Subscribe To Marvel's Spider-Man Launch Trailer Is Full Of Web-Slinging Goodness Updates
If you're looking forward to Marvel's Spider-Man launching on Sept. 7, hopefully the recently released launch trailer will help tide you over for the next few weeks. From pulverizing baddies to swinging through the streets of New York, the team at Insomniac Games has managed to cram a heck of a lot of high-flying action into just a single minute of footage.
The press rollout leading up to the launch of Spider-Man has been pretty impressive. We've seen the game in action a number of times and have even gone hands-on with it ourselves at E3, yet we still don't know too much about what will actually unfold in this original narrative. We've been introduced to villains and friends aplenty and have even been given snippets of plot points to mull over, but we still have no idea who the big bad is or what their end goal is for their dastardly plan.
What we know so far is that Spidey gets lured out to a prison where some of his biggest rivals have been set free. Somewhere along the line Spider-Man is pegged as a nuisance rather than a bringer of justice, which means even the citizens he protects are out to get him. We don't really get any new information from this latest launch trailer, but at least it makes the game look rad as hell for 60 straight seconds. There's plenty of web-slinging, acrobatic evasions and tussles with everyone from The Rhino to The Scorpion, as well as quick appearances from folks that don't actually want to punch Spidey in the face. It's basically a fast and frantic reminder of why we've been so eager to get our hands on the full game as soon as possible.

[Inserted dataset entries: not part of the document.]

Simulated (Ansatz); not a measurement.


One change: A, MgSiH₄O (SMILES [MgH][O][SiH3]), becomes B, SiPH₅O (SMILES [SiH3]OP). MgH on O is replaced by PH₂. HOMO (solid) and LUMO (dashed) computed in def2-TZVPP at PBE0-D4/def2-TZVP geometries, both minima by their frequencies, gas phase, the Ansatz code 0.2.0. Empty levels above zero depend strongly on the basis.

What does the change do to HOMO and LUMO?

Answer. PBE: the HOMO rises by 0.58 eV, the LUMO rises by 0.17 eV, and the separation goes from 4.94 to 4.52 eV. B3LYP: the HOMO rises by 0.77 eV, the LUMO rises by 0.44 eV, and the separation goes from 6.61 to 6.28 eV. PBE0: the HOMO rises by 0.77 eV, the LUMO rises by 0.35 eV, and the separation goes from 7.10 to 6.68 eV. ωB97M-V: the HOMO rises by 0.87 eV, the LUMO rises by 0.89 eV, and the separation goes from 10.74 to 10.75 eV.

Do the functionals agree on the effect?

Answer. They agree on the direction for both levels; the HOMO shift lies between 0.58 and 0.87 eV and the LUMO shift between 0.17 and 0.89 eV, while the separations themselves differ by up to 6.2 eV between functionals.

These days action/adventure games seem more interested in focusing on stealth or extreme difficulty, so we're hoping that Spider-Man is something of a breath of fresh air in that regard. Never to knock games like the Arkham, Uncharted or Tomb Raider series, because they're fantastic, but it will be nice to play a genre entry where the main character isn't constantly trying to stay out of sight. In my time with Spider-Man in June, I got to swing freely around the city in broad daylight and literally crash into ongoing crime while common folk cheered me on. Stealth was encouraged when I dropped into a mob hideout, but going straight ham on those fools proved just as effective. There was a lightness and sense of joy to being Spider-Man, which felt fitting considering the character.
And, in case those earlier comments about a lack of plot details seemed like complaining, we're actually impressed. Assuming lips stay zipped until the game launches, we're excited there will be plenty of secrets to uncover along the way. That seems to be a rare commodity in gaming these days.